According to the study, most of the mining jobs in Minnesota come from the iron ore industry, which should not surprise anyone. As we detailed in the article “Economic Energy,” in Thinking Minnesota, the iron mining industry is the backbone of Northeastern Minnesota’s economy. The high wages paid by the mining industry is one reason why residents of the region are excited about the economic opportunities copper-nickel mining would bring to the region.
An interesting finding in the study is that the mining industry provides great jobs for people without a college degree. In fact, nearly 40 percent of all the jobs that were supported by the mining industry were held by people with only a high school diploma, 16.5 percent had associates degrees, 31 percent had college degrees, 2.7 percent had master’s degrees, and less than 1 percent had a Ph.D.
Creating high-paying, family supporting jobs for people with high school educations is the major benefit to having a strong manufacturing economy. It is these types of jobs, not low-paying tourism jobs, that have traditionally allowed people to buy a house, raise their families, and have their own slice of the American Dream.
The study also found that building a copper nickel mine in Minnesota would have a huge impact on construction employment, creating more than 12,000 jobs, $815
million in labor income, $776 million in value added spending, and $1.5 billion in total output to the state of Minnesota.
It is important to note that Center of the American Experiment’s estimated jobs numbers for copper, nickel, cobalt, and titanium mining in Minnesota did not include construction jobs because we wanted to show the long-term impact of the industry to the state’s economy. Using this methodology, our updated estimates indicate that mining Minnesota’s world-class copper nickel resources would support approximately 14,850 jobs in Minnesota, as you can see in the table below.
The Eagle Mine in Michigan and the Flambeau Mine in Wisconsin, as well as mining in several Canadian operations, show that it is possible to mine for copper and nickel in an environmentally responsible way, even in water-rich environments. However, despite this recent track record of success, the Minnesota DFL has formally adopted a resolution calling for a moratorium banning copper-nickel mining projects in Minnesota.
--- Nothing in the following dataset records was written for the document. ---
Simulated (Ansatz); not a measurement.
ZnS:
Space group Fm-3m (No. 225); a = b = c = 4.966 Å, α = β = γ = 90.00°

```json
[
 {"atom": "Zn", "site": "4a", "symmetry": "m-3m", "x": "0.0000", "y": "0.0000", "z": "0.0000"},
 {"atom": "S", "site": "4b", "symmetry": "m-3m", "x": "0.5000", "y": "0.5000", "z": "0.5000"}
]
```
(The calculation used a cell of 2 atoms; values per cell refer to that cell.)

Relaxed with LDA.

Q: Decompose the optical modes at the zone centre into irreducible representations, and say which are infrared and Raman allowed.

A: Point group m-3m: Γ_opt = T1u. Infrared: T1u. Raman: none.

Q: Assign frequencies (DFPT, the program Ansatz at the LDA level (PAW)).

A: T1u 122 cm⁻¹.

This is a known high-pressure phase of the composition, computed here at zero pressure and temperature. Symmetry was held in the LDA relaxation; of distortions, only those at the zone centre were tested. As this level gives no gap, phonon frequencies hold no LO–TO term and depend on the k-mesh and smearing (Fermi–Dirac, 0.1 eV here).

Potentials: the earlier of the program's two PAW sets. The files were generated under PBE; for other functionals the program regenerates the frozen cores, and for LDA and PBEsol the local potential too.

The resolution clearly shows that real life examples of successful mining won’t be enough to satisfy elected officials who care more about catering to the anti-mining biases of urban liberals than to the needs of hardworking Minnesotans who simply want high-paying mining jobs to put food on their tables.
The UMB study shows that Minnesotans have a lot to gain from mining, but it also shows they have much to lose if it goes away.